This yellow variety is very popular and will yield good-sized onions with excellent storage characteristics. These are great cooking onions and will have a sweet taste once prepared in your favorite recipes. Flattened onion with bronze-yellow skin. Mild, sweet-flavored, fast-growing scallions.
Easily grown from seed if you get an early start and control the weeds while plants are spindly and defenseless. If possible, plant onions to follow either a vegetable that requires clean cultivation or a weed smothering crop.
WHEN TO PLANT: Sow onion seeds indoors in January or February; outdoors in April or May.

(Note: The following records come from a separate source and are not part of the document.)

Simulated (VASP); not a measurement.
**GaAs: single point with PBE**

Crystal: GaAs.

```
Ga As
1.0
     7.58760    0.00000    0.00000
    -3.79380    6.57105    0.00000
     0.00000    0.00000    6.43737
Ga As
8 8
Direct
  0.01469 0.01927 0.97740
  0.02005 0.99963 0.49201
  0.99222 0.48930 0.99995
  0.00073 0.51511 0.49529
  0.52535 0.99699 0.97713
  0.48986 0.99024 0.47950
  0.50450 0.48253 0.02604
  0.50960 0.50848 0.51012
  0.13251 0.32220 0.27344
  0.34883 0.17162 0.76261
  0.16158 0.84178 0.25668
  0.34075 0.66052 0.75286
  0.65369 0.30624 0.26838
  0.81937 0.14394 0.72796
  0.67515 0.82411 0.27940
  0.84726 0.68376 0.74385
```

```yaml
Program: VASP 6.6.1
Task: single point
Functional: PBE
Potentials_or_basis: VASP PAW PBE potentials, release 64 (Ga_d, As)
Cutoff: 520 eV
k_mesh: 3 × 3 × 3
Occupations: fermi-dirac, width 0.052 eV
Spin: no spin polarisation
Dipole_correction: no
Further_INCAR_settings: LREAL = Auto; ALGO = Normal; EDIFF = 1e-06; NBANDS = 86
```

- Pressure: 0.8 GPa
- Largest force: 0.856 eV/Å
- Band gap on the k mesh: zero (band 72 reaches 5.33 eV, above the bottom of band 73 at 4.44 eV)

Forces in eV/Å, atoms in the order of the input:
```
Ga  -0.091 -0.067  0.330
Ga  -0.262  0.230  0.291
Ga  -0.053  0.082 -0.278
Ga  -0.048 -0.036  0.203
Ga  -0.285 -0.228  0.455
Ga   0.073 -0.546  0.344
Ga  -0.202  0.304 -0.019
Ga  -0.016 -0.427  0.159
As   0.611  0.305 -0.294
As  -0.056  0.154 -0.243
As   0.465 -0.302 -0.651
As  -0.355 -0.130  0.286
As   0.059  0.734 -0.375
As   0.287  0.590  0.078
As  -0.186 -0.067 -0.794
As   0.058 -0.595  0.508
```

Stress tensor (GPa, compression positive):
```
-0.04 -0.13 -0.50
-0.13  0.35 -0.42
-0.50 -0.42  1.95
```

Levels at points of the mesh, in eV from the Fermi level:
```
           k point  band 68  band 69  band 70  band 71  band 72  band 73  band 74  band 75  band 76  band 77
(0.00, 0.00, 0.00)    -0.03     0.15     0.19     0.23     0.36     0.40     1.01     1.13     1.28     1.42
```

Why is it necessary to get such and early start with onions from seed? Because the onion's ability to form a bulb is influenced by the length of the day. It's the short dark period that makes onions shape up. Onions suitable for the northern states are called long day onions. They start to form bulbs when days grown long and night grow short. If you've gotten a head start with your seedlings, your onion plants will be well developed at bulbing time and therefore vigorous enough to produce a good sized bulb. When the day length becomes right, a spindly young onion plant will bulb up on que just like an older one, but the bulb will be puny. Our southern states, being closer to the equator, have somewhat longer summer nights, so growers there choose short-day varieties, which don't require such a short period to trigger bulbing.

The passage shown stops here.